Calmly the British agent shot Rasputin between the eyes.
‘I don’t think we’ll be hearing anymore from him. Now do you have anymore of those lovely cakes left?

It seems that whilst investigating the famous monk’s demise, Richard Cullen, previously a high ranking Metropolitan Police Officer, and a trainer of police cadets in forensic detective work in Russia noticed that Rasputin had a bullet hole in his head, not mentioned in any eyewitness account of his death. Furthermore on viewing the photos of the crime scene, still held in the state archives he noticed a blood trail from the house, and then a large gap and another large blood splatter near the gates of the building.

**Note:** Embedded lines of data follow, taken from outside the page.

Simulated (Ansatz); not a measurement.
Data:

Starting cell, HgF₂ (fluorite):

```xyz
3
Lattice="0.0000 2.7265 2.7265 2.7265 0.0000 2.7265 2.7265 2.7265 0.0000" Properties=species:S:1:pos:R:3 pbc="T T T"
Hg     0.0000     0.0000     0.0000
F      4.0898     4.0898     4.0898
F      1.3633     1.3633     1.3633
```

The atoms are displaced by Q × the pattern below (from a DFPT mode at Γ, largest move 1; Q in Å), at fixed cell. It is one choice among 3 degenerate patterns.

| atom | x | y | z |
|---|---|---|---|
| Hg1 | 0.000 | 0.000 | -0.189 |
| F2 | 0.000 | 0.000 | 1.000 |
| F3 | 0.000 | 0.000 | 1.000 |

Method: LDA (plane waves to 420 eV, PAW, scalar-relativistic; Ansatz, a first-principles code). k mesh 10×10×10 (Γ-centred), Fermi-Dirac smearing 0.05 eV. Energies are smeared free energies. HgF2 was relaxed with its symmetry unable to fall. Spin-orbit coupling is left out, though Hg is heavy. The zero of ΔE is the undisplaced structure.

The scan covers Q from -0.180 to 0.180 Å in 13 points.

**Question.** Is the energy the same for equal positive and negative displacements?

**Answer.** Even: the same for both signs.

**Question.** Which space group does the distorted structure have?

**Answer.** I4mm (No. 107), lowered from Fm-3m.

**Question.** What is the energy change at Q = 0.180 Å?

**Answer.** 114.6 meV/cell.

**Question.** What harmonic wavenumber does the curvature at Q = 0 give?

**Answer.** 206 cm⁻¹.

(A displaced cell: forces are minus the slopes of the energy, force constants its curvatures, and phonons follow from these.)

Thinking this quite strange he re-read all the eye witness accounts and noticed, like the good investigator he was that they didn’t tally and they seemed to be hiding something. Accounts mentioned the mysterious appearance of Oswald Rayner, whom he later identified as a British Secret Intelligence Service operative and found evidence buried in British state papers alluding to his removal of ‘dark forces’; the British code name for Rasputin effectively confirming he had applied the coup de grace. Truth isn’t always is stranger than fiction, but it generally is more interesting.
Very interesting - I've often, well now and and then, wondered at Rasputin's constitution. And I understand that Ian Fleming was advised to take up fiction to exorcise his sadistic fantasies more safely than he might, otherwise, have done.